Global properties of the HI high velocity sky, a statistical investigation based on the LAB survey

TL;DR

This study analyzes the properties and structure of high velocity clouds (HVCs) in the Milky Way using the LAB survey, revealing multi-phase structures, interaction indications, and implications for halo pressure estimates.

Contribution

It provides a detailed statistical analysis of HVC complexes, identifying their multi-component structure and revising mass and pressure estimates based on new line width measurements.

Findings

HVC complexes exhibit a multi-component structure with cold and broad line regions.

The line widths suggest HVC masses should be scaled up by a factor of 1.4.

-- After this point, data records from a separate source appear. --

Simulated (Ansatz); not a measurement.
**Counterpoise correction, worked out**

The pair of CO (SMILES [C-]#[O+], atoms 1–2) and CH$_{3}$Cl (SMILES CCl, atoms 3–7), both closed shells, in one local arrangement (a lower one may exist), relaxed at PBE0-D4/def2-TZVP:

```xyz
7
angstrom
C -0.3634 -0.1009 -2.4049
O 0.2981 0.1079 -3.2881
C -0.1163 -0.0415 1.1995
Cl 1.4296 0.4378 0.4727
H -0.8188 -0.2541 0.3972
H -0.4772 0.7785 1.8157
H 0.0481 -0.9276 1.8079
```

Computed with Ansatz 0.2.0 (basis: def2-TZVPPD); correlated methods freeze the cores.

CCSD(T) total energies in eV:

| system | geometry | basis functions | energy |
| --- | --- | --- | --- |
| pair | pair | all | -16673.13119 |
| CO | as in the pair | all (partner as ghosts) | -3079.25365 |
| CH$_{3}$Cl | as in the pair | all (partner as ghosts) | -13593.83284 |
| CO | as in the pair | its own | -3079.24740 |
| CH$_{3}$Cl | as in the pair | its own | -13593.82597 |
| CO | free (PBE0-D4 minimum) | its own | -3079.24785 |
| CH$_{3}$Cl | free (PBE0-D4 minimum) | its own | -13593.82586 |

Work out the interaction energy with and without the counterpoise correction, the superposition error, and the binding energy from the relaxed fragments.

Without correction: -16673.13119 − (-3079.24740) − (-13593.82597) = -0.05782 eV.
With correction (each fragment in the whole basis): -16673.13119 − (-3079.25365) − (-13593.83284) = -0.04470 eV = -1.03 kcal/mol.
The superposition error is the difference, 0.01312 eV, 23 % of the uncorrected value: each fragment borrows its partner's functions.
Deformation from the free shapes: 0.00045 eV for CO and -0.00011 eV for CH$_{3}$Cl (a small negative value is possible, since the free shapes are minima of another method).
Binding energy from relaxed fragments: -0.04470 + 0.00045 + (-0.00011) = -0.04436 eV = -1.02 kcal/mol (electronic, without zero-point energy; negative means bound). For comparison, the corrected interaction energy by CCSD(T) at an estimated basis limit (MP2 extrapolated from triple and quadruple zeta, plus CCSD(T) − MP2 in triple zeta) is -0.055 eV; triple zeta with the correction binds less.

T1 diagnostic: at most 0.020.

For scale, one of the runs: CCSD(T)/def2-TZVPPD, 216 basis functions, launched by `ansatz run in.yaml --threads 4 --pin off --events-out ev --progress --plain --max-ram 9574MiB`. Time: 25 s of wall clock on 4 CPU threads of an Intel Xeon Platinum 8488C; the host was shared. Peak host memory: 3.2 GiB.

Halo pressure estimates need to be increased by a factor of 2.

Abstract

We study the properties of all major HVC complexes from a sample compiled 1991 by Wakker & van Woerden (WvW). We use the Leiden/Argentine/Bonn all sky 21-cm line survey and decompose the profiles into Gaussian components. We find a well defined multi-component structure for most of the HVC complexes. The cold HVC phase has lines with typical velocity dispersions of sigma = 3 km/s and exists only within more extended broad line regions, typically with sigma = 12 km/s. The motions of the cores relative to the envelopes are characterized by Mach numbers M = 1.5. The center velocities of the cores within a HVC complex have typical dispersions of 20 km/s. Remarkable is the well defined two-component structure for some prominent HVC complexes in the outskirts of the Milky Way: Complex H, the Magellanic Stream and the Leading Arm. There might be some indications for an interaction between HVCs and disk gas at intermediate velocities. This is possible for complex H, M, C, WB, WD, WE, WC, R, G, GCP, and OA, but not for complex A, MS, ACVHV, EN, WA, and P. Conclusions: The line widths, determined by us, imply that estimates of HVC masses, as far as derived from the WvW database, need to be scaled up by a factor 1.4. Correspondingly, guesses for the external pressure of a confining coronal gas need to be revised upward by a factor of 2. The HVC multi-phase structure implies in general that currently the halo pressure is significantly underestimated. In consequence, the HVC multi-phase structure may indicate that most of the complexes are circum-galactic. HVCs have turbulent energy densities which are an order of magnitude larger than that of comparable clumps in the Galactic disk.